United absolutely needs to figure out how to mitigate the structural challenges it faces at EWR – things are always going to be operationally tight when you have an airport with limited room for terminal expansion, only 2 runways in some of the busiest airspace of the world, and robust demand for high frequency on routes. They need to be able to isolate Newark from impacting the rest of the network on these days. Kirby also has work to do in fixing the relationship with crews, and he really dug himself in a hole with the poor optics of the private jet. Now that’s going to be what lingers in the minds of the public, regulators, and employees instead of actually finding a solution to this problem.
Perhaps one of the best comments I have read in years. Have no clue who you are but you have a knack for the nuances and explaining them well.
Bottom line is, that’s what Kirby should have done, explain them so succintly. Instead of blanket blaming the FAA. Further, it was his job to anticipate exactly this scenario, which I believe the DOT warned them of earlier this year as to the summer schedule, and make the adjustments needed. Instead, it seems to me, Kirby rolled the dice. And then ran home on a private jet to escape the backlash.

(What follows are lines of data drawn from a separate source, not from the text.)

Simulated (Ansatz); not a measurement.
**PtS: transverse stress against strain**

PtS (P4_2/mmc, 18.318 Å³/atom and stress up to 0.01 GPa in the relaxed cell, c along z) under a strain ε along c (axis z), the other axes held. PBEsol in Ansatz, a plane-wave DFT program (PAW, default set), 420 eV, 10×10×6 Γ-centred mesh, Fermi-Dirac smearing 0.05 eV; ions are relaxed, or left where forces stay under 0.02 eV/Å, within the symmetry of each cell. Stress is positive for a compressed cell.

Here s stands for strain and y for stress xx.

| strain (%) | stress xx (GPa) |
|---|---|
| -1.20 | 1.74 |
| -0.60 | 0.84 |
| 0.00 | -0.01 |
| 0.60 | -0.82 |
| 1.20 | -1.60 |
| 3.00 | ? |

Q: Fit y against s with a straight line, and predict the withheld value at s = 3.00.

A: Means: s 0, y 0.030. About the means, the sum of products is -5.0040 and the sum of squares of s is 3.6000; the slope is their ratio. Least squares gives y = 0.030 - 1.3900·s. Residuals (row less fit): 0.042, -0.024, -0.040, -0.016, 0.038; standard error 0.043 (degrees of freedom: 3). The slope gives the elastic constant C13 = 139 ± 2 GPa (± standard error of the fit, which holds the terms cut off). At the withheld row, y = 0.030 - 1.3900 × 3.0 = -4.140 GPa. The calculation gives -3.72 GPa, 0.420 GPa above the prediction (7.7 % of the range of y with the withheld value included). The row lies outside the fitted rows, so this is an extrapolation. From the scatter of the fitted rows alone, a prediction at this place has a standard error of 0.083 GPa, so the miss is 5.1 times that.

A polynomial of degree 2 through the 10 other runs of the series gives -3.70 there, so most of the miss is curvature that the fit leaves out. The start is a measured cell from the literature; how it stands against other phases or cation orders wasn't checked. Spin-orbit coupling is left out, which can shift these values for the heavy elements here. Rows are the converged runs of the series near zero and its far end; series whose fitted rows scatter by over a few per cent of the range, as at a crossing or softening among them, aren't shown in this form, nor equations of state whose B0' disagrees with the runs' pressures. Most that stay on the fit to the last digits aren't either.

What’s new at EWR is the extreme low staffing at ATC – UA needs to dial back a bit until that’s addressed.
It’s operated and grown as a modestly less reliable airport than JFK/LGA a few storms a year .
A new terminal just opened with more gates to come.
SFO is a truly hamstrung airport whenever that market recovers from the tech bust with the parallel runways and a duct tape staggered landing protocol
Why no mention that he hasn’t returned to Continentals hub and spoke system of flights?
If there’s weather in 1 region, it doesn’t take down your entire airline…
Good news is that their meltdown (btw. glad you finally officially called it as such lol) is just about over, if FlightAware is any indication
Bad news is that, IMO, other airlines with fortress hubs (like DL in ATL, AA in DFW etc, or heck, UA again in IAH) is one bad weather away from experiencing the same thing, and I’m not really sure, at least in DL’s case, if they’re any more prepared than UA.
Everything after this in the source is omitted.